Comment by silverliver
16 days ago
We are driving full speed into a xerox 2.0 moment and this time we are doing so knowingly. At least with xerox, the errors were out of place and easy to detect by a human. I wonder how many innocent people will lose their lives or be falsely incarcerated because of this. I wonder if we will adapt our systems and procedures to account for hallucinations and "85%" accuracy.
And no, outlawing use the use of AI or increasing liability with its use will have next to nothing to deter its misuse and everyone knows it. My heart goes out to the remaining 15%.
I love generative AI as a technology. But the worst thing about its arrival has been the reckless abandonment of all engineering discipline and common sense. It’s embarrassing.
CCC talk about Xerox copiers changing numbers when doing OCR:
https://media.ccc.de/v/31c3_-_6558_-_de_-_saal_g_-_201412282...
Would be nice to get a translation for a broader audience, glad folks are reporting this out!

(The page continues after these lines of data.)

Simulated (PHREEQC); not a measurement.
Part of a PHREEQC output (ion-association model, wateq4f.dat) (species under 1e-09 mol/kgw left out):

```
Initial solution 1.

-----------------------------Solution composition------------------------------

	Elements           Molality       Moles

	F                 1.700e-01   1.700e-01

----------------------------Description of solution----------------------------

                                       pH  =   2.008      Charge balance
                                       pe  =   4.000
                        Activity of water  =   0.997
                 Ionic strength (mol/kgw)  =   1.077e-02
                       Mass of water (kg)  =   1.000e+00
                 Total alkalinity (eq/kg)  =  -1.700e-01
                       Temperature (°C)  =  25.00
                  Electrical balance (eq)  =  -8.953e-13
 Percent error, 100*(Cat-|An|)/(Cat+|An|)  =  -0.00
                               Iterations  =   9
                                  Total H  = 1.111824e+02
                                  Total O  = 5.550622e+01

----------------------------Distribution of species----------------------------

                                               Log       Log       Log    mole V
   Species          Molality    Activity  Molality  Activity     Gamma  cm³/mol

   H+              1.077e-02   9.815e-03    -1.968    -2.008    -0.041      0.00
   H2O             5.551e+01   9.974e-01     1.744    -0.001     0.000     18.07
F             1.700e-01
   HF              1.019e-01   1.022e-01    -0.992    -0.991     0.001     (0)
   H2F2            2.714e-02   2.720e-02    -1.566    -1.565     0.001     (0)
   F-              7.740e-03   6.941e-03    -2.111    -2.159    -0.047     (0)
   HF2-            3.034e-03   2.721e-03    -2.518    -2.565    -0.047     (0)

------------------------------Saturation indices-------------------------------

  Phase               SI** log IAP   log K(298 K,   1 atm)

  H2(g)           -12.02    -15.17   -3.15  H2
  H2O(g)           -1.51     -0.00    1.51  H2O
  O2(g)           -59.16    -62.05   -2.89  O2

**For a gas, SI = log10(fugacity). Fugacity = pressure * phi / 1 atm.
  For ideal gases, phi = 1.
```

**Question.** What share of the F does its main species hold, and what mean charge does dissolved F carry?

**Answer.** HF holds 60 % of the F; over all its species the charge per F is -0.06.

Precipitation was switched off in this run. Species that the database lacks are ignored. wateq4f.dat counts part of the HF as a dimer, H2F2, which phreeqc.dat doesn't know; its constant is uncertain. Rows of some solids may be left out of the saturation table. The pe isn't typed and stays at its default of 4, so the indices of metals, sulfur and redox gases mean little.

There is a translated one: https://www.youtube.com/watch?v=zXXmhxbQ-hk
the first thing that guy says that existing non-AI solutions are not that great. then he says that AI beats them in the accuracy. so i don't quite understand the point you're trying to make here
Humans accept a degree of error for convenience. (driving is one of them). But no, 15% is not the acceptable rate. More like 0.15% to 0.015% depending on the country.
Meh, just maintain an audit log and an escalation subsystem. No need to be luddites when the problems are process, not tech stack.